From my time as leader, and indeed from reading the memoirs of previous leaders, I know that no leader of the Liberal Democrats worth his salt would ever dare to predict how every Liberal Democrat was going to vote at any given time. But we hope that the critical mass will be such that it will send a helpful signal to those on the Treasury Bench and give me a sentence or two for my own memoirs, if I ever get round to them.
I do not want to get into detail at this stage in the debate: my objection is more a philosophical and political observation. It is right that a party that can look back to a lineage including Beveridge and Lloyd George should make this reflection—that there is a large measure of political device about the Bill, which emanates in particular from the personage of the Chancellor of the Exchequer, aided and abetted by the Prime Minister. I say that because a tactical judgment has been made by the Conservative—not coalition—high command that this can be a very useful dividing stretch of water to place between themselves and, in particular, the Labour party with a view to the next election.

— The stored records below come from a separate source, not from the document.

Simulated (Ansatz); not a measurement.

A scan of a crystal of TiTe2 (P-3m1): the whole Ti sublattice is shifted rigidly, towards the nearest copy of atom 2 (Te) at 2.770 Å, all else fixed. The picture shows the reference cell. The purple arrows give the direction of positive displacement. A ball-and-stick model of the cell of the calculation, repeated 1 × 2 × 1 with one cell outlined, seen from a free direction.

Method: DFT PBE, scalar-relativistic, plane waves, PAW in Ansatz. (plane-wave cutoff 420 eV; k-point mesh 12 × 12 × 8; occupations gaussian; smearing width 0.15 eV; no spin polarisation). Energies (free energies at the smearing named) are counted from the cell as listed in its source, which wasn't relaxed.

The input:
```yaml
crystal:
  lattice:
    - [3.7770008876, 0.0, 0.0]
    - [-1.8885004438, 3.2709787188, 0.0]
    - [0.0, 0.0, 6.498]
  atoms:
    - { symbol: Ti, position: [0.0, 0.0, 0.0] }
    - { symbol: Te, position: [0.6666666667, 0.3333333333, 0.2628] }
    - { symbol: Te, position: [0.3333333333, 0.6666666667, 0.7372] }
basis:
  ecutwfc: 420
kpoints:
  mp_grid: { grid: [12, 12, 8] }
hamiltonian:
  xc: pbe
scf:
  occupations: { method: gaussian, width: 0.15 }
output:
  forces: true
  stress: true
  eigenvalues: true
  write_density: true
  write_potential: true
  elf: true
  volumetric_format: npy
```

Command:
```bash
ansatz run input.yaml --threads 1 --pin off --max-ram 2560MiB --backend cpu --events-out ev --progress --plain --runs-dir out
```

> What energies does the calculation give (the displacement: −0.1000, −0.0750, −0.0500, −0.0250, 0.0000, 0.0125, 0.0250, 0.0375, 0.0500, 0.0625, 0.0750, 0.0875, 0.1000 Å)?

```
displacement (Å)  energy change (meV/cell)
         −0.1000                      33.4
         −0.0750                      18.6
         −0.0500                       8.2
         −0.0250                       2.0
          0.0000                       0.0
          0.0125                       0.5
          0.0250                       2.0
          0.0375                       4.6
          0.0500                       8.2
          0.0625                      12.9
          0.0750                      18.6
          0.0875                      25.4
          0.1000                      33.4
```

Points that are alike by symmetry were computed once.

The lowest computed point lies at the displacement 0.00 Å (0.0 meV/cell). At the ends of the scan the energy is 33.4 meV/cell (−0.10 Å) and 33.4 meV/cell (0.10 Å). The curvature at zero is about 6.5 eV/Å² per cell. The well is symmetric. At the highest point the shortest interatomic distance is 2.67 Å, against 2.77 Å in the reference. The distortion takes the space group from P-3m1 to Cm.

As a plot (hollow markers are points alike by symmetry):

We are not against the politics of choice, argumentation and the clash of ideas—what is the point of a House of Commons and a parliamentary democracy without that? But the insidious aspect of the Bill is that, in seeking to open up a philosophical divide of that type, it becomes not an issue of political leadership, but of political pandering to some of the fears, insecurities and downright prejudices that can be stoked up in society—the “us and them” mentality and the sense of resentment and envy. When people start playing fast and loose with those factors—and we have seen early examples against the backdrop of this legislation in the last week to 10 days —they are following a very risky strategy indeed.
I was pleased that the Deputy Prime Minister—the leader of my party—spoke out robustly against the initial posters and some of the leaflets that the Conservatives were producing. However, where the temptation of Her Majesty’s Britannic and historic Conservative and Unionist party is concerned about opportunism within the welfare state historically and playing that card to their advantage and to the disadvantage of others, I would take reassurances from them on that this week as assuredly as I would take reassurances on Wednesday night from the Prime Minister about the direction of their European policy. That is the fact of the matter. But if that is the game that we are playing—and I fear it is—the Liberal Democrats should ensure a clear distance between ourselves and the Conservatives, given our political lineage.
My second point is, as my hon. Friend the Member for St Ives said, that the presence of my hon. Friend the Minister of State—and other colleagues, both in the coalition as Ministers and outside it—has added strength to the philosophical and practical arguments that we seek to bring to social policy. Before the last election, I shared a party platform at one of our conferences with the leader of my party. We were speaking about aspects of social policy, and the point I made to him and to the audience I repeat tonight. We can be tough-minded—indeed much more tough-minded than many an outside commentator ever expected the Liberal Democrats would or could be when the coalition was entered into two and a half years ago—and that has been proven. What we have to remind people of—with a view to the next election—is that our party and our cause is not just
about the head, but must also be about the heart. Many people will view this Bill as hard-hearted, and many will remember that when they come to cast their votes. In part, what we are trying to do here is remind that section of our electorate, our membership, our activists, our sympathisers and our supporters whom we want to come back over the second half of this Parliament, that while the head remains rigorous in government, the heart has not been lost in the wider environ that is UK Liberal Democracy.
My final point is one that I believe my hon. Friend the Member for Argyll and Bute (Mr Reid), who has had such excellent and characteristically detailed input to our internal discussions, raised with the Prime Minister only last Wednesday at Prime Minister’s questions. In setting this arbitrary and post-2015 set of legislative strictures on what will happen to benefits uprating, what account had been taken of the difficult art of gazing into the crystal ball where future levels of inflation are concerned, not least where trends in food and energy prices are involved? The answer, frankly, in any fair-minded way, came there none from the Prime Minister to my hon. Friend.
7 pm
Thinking back to the awful events that the Prime Minister was describing in this House a few hours ago before this debate, if the Ministry of Defence ever committed itself to a course of action without some sense of a contingency there would great criticism from across the political spectrum. As drafted—which is why the amendment is so important—the Bill will commit the Government, and beyond what can be the lifetime of this Government and this Parliament, to a course of action for which there is no contingency. That is not a social, political or economic blank cheque that those of us who put our name to this amendment, and will vote for it, wish to extend.